Maryland Dog Laws — Bite Liability, Leash & Dangerous-Dog Rules

The state-level rules every owner and walker in Maryland should know. Local leash lengths, licensing and off-leash rules are set by each city — find those on the city pages below.

Maryland puts a rebuttable-presumption strict liability on owners (true strict liability if the dog is at large), judges walkers under negligence, and — like Virginia — bars a victim even 1% at fault.

Dog bites: owners, at-large, and non-owners (Cts. & Jud. Proc. § 3-1901)

Maryland (Cts. & Jud. Proc. § 3-1901, effective April 8, 2014) treats owners and non-owners differently. For an owner (subsection a), a dog causing injury creates a rebuttable presumption the owner knew or should have known the dog was dangerous — effectively strict liability unless the owner proves the dog had no dangerous tendencies and they could not have known; it covers non-bite injuries. For a dog running at large (subsection c), there is true strict liability with no presumption to rebut (narrow trespass, crime, or provocation exceptions). A non-owner, including a dog-walker or sitter (subsection b), is governed by common-law negligence — liable if they failed to use reasonable care.

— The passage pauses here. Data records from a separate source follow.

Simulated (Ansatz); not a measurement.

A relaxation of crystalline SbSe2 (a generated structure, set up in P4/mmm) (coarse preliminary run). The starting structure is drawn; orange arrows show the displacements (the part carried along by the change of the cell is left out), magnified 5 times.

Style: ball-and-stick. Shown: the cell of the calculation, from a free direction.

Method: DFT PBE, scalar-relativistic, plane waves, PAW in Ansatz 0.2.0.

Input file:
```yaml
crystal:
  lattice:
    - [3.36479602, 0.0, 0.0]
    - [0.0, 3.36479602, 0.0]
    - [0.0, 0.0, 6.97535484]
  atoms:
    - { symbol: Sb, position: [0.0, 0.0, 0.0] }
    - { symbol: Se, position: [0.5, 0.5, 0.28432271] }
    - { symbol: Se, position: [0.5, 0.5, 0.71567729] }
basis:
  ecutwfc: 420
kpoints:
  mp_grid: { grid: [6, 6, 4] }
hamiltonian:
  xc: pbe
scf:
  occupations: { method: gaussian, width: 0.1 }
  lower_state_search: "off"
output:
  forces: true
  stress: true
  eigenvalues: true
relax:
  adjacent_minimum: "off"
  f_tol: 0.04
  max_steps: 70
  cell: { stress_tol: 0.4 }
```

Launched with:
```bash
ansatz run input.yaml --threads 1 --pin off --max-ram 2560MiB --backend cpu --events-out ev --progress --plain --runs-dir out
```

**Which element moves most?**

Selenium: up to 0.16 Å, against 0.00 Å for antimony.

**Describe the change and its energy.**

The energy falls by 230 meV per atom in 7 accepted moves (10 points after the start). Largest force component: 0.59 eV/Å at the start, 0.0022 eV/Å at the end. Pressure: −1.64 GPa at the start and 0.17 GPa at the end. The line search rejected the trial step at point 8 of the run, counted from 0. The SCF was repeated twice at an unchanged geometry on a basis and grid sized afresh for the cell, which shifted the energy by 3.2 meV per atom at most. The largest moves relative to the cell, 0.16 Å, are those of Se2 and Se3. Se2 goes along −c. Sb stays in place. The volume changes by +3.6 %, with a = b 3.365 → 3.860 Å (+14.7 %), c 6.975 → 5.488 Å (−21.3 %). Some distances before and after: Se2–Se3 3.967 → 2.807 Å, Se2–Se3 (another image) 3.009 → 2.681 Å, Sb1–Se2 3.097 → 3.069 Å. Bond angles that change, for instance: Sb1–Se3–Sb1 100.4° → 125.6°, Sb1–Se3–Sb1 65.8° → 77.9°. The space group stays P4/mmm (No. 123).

The walker case: Latz v. Parr (leash length in a crowd)

The walker-critical case is Latz v. Parr (2021): a dog walker who used too long a leash while taking a dog through a crowd could be liable in negligence if someone trips or is injured, because a reasonable person would have used a shorter leash. A Maryland walker's exposure is negligence-based and very concrete — leash length and crowd control decide it.

Contributory negligence, breed & time limit

⚠️ Maryland is a contributory-negligence state (one of only about four, plus DC) — a victim 1% at fault recovers nothing, which helps a defendant but is brutal if you are the one hurt. There is no statewide leash law — rules are local, and a violation supports negligence per se. Maryland has been breed-neutral since 2014. The personal-injury limit is three years.

This is general information about Maryland law, not legal advice. Confirm current rules with the official state and municipal sources.